I am seeing O rings as spacers on bottom valve caps more often. Is there any sonic reason for them?
Here's one train of thought on the subject...
Adjusting Valve Cap Tension
Thanks Dale, I was driving by the local hardware store yesterday and had my trumpets in the trunk.................... So I bought a set for my Bach 43 Bflat and my Bach 184L, both with heavy valve caps. Something else to tweak and complain about instead of actually blaming the nut on the other end of the mouthpiece!
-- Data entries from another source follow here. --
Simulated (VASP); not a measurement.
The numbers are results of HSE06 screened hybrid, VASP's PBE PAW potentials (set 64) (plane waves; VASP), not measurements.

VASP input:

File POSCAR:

That's exactly the two horns I have! (at least, the two I play the most). I tried o-rings on my 184 per the Osmun instructions and couldn't really tell any difference. I found I like both the 43 and 184 with a heavy cap on 1 & 3 and a regular cap on 2. Probably all in my head, but that's part of the game...
From the link:
"Properly adjusted bottom valve caps can improve the response, intonation, and flexibility of the trumpet. The tension of the caps is controlled with neoprene o-rings, which are installed on the outside of the casing, over the threads. Screwing the bottom cap up against the o-ring compresses it, tensioning the threads. In order to perform satisfactorily the o-ring needs to be both thick and of a sufficiently high durometer to produce the necessary tension. Once the o-rings have been installed the thread tension of each bottom cap can be adjusted. ...Once you have found this subtle spot, the bad news is that you have to do fine tuning on a regular basis. Changes in temperature and humidity as well as the stretching of the rings can change the whole game. A recommended change of approximately once a month will keep you from having over stretched rings."
Sounds like a lot of (constant) work to fing the sweet spot...
On a "pimped" standard trumpet, the results are probably more cosmetic. I did some tests in the late 90s with my Bach 72* and 229H CL. I had just purchased a Monette Ajna2 where the difference was very noticable. On the Bachs no amount of weight or tension made them any better. On my C the intonation even got worse. Ever since I am a believer in comprehensive design. If heavy is what you want, you have to add weight at all of the critical areas, not just mouthpiece and valve caps.
I realize the charm of playing trumpet designer and believing that for a couple of bucks, being able to achieve what well informed engineers were not able to.
On my Monette (in the mean time a Prana3), I don't play with any sweet spots. I just tighten the 3rd valve alot and the other two are just snug enough not to be loose.
Thanks Rowuk. I have no problem 'pimped' on a standard horn, with no sonic difference. If anything, the O rings will keep the bottom caps from being frozen on my least used horns. Like I previously stated, I like the heavy valve caps on my two Bach's because of the way they feel in my hand.
My MF Prana came with no O rings. I put them on to try and didn't like it. It seemed to tighten up the trumpet. Notes clicked in a little better but over all it didn't seem to play better. I didn't like it at all for lead playing.
I might see about O-rings on mine. Sonically, it'll make squat difference, but at least I can get them off again! Dang valve oil flows down, turns to glue, and good luck getting them off.
But on my horn, heh, no sonic difference.